Often this week, I felt like I had been fully immersed in a John Lennon song, circa 1967 (though the remarkably uptight GOP rank-and-file - afraid of every conceivable bogeyman out there, but nothing so much as their own sexual urges - was usually sufficient to snap me back to the awful present). What a little LSD trip of a convention this was. Mitt! You're such an eggman! Lieberman! What a freaking plasticine porter you are, dude! Goo Goo G'joob on all you corporation tee-shirts.
I'm crying. Yeah, yeah, yeah, I really am.
But truly the most bizarre event of all at the convention was the one that didn't happen. Once again, one could certainly be excused for thinking that control of the government has been in the hands of some Baader-Meinhof Provisional Revolutionary People's Movement Vanguard Government, or such, this last decade. Oddly, though, it turns out that America has in fact been controlled by the most reactionary government ever in American history. Strange, then, that a convention chock-a-block with reactionaries didn't stop a moment to sing the praises of the good lads Bush and Cheney. A sitting president from your own party who has delivered on ninety-five percent of your agenda, and what - no gaudy, gauzy tribute video with swelling background music? No valedictory address before the raving party faithful? Hmmm. Why do you suppose that might be?
Perhaps Bush was just too modest to highlight all the accomplishments of his eight years. You know. The great economy, the capture of Bin Laden, two wars well managed and brought to a swift conclusion, the tightening of relations with our allies, the rise in home values, the fall in gas prices, the drop in unemployment, the lowering of the national debt, the strength of the dollar, the responsible efforts addressing global warming, the emergency management response to Hurricane Katrina, the personal freedoms defended like those of the Terri Schiavo family, the protection of the Bill of Rights, the restoration of the balance of power between the branches of government, the steadfastness against human rights violations in Darfur and Guantánamo, the blocking of nuclear proliferation in North Korea and all over the world by Pakistan, the solving of the Israeli-Palestinian conflict, the creation of universal healthcare coverage in America, the investment in rebuilding our infrastructure, the popular success of No Child Left Behind, the unifying of our country, and so very, very much more. Indeed, perhaps it is simply because the list of accomplishments is just so long that they decided to forego this ritual that is part of every convention where there is an incumbent president.
Peronally, I was hoping that Bush would reprise his 2000 nomination acceptance speech this year. You know, the one where he derided Al Gore for arguing that Bush's policies would be "risky". The one with the repeating riff, "They have not led. We will." I thought a catalogue of all the ways in which Bush has led these last eight years, and all the successes he's had compared to his Democratic predecessor would have really helped John McCain, don't you? I wonder why they missed such an obvious opportunity to help their campaign.

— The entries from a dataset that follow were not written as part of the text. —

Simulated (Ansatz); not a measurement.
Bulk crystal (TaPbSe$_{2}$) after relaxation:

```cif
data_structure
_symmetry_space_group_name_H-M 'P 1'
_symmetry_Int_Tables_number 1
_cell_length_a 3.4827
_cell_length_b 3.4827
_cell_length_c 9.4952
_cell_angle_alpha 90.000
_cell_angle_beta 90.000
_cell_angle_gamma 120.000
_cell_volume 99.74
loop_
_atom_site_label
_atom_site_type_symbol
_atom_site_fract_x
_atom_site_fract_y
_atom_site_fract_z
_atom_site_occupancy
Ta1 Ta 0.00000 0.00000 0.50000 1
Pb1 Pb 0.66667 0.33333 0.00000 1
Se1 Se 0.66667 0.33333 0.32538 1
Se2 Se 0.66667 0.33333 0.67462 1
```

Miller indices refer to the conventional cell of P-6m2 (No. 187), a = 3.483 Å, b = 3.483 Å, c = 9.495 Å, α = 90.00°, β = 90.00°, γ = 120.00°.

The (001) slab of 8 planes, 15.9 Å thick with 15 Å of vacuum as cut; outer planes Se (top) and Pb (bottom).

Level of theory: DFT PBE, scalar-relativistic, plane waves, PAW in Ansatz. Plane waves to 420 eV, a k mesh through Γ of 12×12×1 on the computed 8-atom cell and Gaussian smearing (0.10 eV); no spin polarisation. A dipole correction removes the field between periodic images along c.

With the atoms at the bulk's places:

There were so many lowlights to the Republican convention this year, it's hard to know which was the ugliest episode of all. Was it Joe Lieberman whoring for a cabinet position? Was it Rudy Giuliani and Sarah Palin condescendingly mocking Barack Obama because he was once a community organizer? Was it McCain, himself, going on endlessly about his POW days, trying to guilt-trip us into giving him a little ride into history because he was once shot down while bombing Vietnamese peasants into oblivion? I think my favorite had to be Fred Thompson's not-so-subtle questioning of Obama's patriotism by saying we need a president who won't apologize for America abroad, and one who won't give teleprompter speeches designed to appeal to America's critics overseas. Wow. Such brass. And such a pathetically immature society we are, where comments such as these could be remotely effective.
What all of this signals clearly is that McCain has fully given himself over to the win-at-any-cost, Karl Rove acolyte Steve Schmidt and his team, who have been running his scorched earth campaign for several months now. These are the very same people who ate McCain himself alive in 2000, using the most vicious techniques found anywhere in the political sphere, as a result of which the candidate was justifiably outraged and incensed in the extreme. These animals have been ripping apart the fabric of American democracy for decades now, using race, homophobia, faux patriotism, fear, immigration, deceit and the dirtiest of tricks to continue winning office at any cost. And the cost has been great indeed.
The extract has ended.